In 1832 he was commissioned by the government to revisit England, to furnish a report on the various charitable organizations, especially those connected with prisons and alms-houses. This brought him into closer relations with Elizabeth Fry, as well as with many other noble men and women of all ranks who were caring for the poor and neglected of England. He extended his journey to Scotland, met Dr. Chalmers, and found his heart strangely touched by what he saw. His spiritual experience had deepened with the years, and while here he wrote to some friends, “The Lord greatly quickens me.”
His heart became still more open to works of mercy and love, and he gathered rich experiences which were afterward utilized in his work.
Fliedner had now attained a certain reputation of his own as a friend to prisoners and outcasts. It was not surprising, therefore, that a poor female convict, discharged from the prison at Werden, should have taken the weary six miles’ walk to Kaiserswerth September 17, 1833, to ask the good pastor for help. There stood in the parsonage garden a little summer-house twelve feet square, with an attic. This was offered to the convict Minna as062/58 a temporary refuge, and she became the first inmate of the Kaiserswerth institutions. She had arrived at an opportune moment. In the previous spring Count Spee, the President of the Prison Society, had urged the founding of two institutions, one Lutheran and one Catholic, to receive discharged female convicts. Fliedner, who had seen such refuges in England, declared himself ready for the plan, and tried to induce the pastors of the larger and wealthier communities in the neighborhood to locate the Protestant asylum in some one of these cities. No one responded to his appeal. His wife, whose courage was often greater than his own, urged him to make a beginning in the little village where he lived, unpromising as the conditions seemed, and after a little hesitation, seeing no one was ready to assume any responsibility in a matter that he took so deeply to heart, the good pastor decided to follow her advice. The old parsonage was for rent, and he secured it on low terms.
Frau Fliedner had a friend of her school-days and early youth, now a woman of experience and ability. She sent for her to come and visit them to see if she would become the superintendent of the refuge, but shortly after her arrival she was taken sick, and her friends sent letters of expostulation063/59 urging her to return. Just now, when affairs were in rather an untoward state, appeared the first inmate. Let Fliedner tell the story:
“We at first gave her lodging in my summer-house, and the necessity of attending to her did more good to the poor, distressed superintendent than all her quinine and mixtures. Countess Spee, the wife of our president, had prophesied that our inmates would never remain with us a month, they would certainly run away. So when the first month was over I marched over to Heltorf and triumphantly announced, ‘Minna is yet there.’ Minna was followed by another, and the garden-house became too small.”

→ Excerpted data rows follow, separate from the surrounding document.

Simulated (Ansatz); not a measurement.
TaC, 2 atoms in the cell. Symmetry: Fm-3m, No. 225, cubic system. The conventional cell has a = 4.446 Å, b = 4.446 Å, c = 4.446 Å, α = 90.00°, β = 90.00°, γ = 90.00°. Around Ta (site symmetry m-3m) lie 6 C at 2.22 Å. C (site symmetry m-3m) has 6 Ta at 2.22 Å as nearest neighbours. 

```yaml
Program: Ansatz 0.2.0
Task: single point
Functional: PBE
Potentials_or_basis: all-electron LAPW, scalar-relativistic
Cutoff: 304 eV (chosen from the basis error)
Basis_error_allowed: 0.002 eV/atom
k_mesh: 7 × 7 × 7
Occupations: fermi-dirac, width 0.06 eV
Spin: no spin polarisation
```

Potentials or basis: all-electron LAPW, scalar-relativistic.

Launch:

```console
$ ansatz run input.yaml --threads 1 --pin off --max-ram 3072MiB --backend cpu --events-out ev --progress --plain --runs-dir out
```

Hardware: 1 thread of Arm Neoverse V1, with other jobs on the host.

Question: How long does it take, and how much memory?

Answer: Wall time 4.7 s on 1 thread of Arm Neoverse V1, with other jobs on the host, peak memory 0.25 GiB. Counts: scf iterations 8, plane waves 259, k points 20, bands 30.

Finally Fliedner obtained possession of the house he had hired, after some delay on the part of the former tenants, and the asylum was opened. The number of inmates increased, and Fräulein Göbel soon had more than she could manage. She must have an assistant. The need of trained Christian workers, who could care for these poor women, grew daily more apparent.
Fliedner’s thoughts constantly dwelt on the subject; they gave him no rest. He had discovered with joyful surprise in 1827 the traces of the apostolic deaconesses among the Mennonites, and two years later he wrote:
“Does not the experience of this our sister Church, do not the women societies in our last war, does not the holy activity of an Elizabeth Fry and her helpers in England, and the women’s associations of Russia and Prussia formed after their model to care for the bodies and souls of women prisoners—do all these not show what great power God-fearing, pious women possess for the up-building of Christ’s kingdom as soon as they have opportunity to develop it?”[5]
His practical experience with the work he had in hand brought him to the same conclusion; namely, that there must be training-schools where Christian women, especially set apart for such service, could have instruction and practice in the duties they had undertaken. As a consequence there were drawn up in May, 1836, and signed by Fliedner and a few friends, the statutes of the Rhenish-Westphalian Deaconess Society.
Fliedner had now reached the work that was henceforth to be his life mission; that is, the restoration of deaconesses to the Christian Church of the nineteenth century.